3 practice structure considerations
When you are starting up in practice it is important that you are aware of the options to consider. Often the first steps are the most difficult ones. Our Setting up in practice pages will help by pointing you in the direction of answers to some key questions.
1. What structure is right for you?
There are a number of different practice structures used even in ‘start-up’ situations. You will need to consider your own situation to work out what is right for you. While tax considerations are important, you should consider risk management considerations too.
The vast majority of practitioners start as ‘solo’ practitioners (sole practitioners with no staff), become ‘sole’ practitioners (sole practitioners with staff) and then may become partners. The term ‘partner’ is interchangeable in terms of legal structures.
It is increasingly common to see a corporate structure used. This gives various advantages and can position the practitioner as using the same structure of a company as is advised to clients.
The partnership model remains popular and may be a next step after your initial successful years as a sole practitioner. But some new principals wish to start as partnerships (with other practitioners or with their spouse) and some of course may be hiving off from existing provincial firms. So the partnership concept, which is well known and tried and tested, is still common. The partnership agreement helpsheet provides a simple aide-mémoire for practitioners about the content and the value of partnership agreements.
Clearly risk management may be improved by using the LLP model. ICAEW provides information on partnership, LLP and corporate practice structures.
Whichever structure you choose, you will need to notify us of your practice. This includes if you are setting up as a sole practitioner.
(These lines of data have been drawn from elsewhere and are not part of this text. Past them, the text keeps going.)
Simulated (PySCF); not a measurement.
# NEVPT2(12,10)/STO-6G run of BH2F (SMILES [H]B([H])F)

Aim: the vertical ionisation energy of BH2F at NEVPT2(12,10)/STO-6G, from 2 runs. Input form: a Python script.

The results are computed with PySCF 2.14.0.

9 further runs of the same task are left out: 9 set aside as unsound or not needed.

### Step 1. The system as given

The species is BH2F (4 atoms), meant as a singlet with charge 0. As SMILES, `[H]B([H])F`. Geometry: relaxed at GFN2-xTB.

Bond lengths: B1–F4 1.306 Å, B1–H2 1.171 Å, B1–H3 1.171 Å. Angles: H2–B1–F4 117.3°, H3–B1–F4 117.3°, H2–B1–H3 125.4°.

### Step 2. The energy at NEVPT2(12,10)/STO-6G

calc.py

2. Who are the principals?
Spouses are often shareholders and/or directors and often they may be non-members.
If non-members are principals in regulated firms (audit, DPB, insolvency or probate regulations or a firm using the description ICAEW Chartered Accountants) ICAEW requires them to be affiliates. This can increase the cost if spouses who are not ICAEW members or entitled to ICAEW affiliate status are partners or directors (see Apply to be an affiliate).
And it is also important to consider the definition of member firms. If your firm is not a member firm, you will not be entitled to be covered by ICAEW’s Practice Assurance Standards, or money laundering supervision scheme.
3. Appointing an alternate
As a sole practitioner, it is a good idea to have an alternate in place so the management of your practice can take place if you are ill. This could be a reciprocal arrangement. In regulated areas such as audit, insolvency and probate, there could be issues with your alternate acting in your place but these are rarely encountered. You cannot sign audit reports as an alternate.
ICAEW requires an alternate if you hold client money. If this is the case, you are required to notify ICAEW of the alternate who should be a signatory to your client bank account/s in order that they can deal with requests by clients for payment of client monies. It is not required that the alternate is a member so some firms prefer to appoint their spouse.
If you want to appoint an alternate, we strongly recommend you formalise this. There are advantages to the alternate acting as your bank signatory although we are aware some firms retain signing rights with their spouse while permitting the alternate to manage the day-to-day affairs of the practice. Your preference is the driver.
ICAEW’s helpsheet about alternates extends the discussion to how to manage the affairs of a firm in the unfortunate event of a practitioner’s death. This is a complex subject in itself. It is prudent to consider now and have a process in place which will give peace of mind to the surviving relatives and help the swift sale of your practice.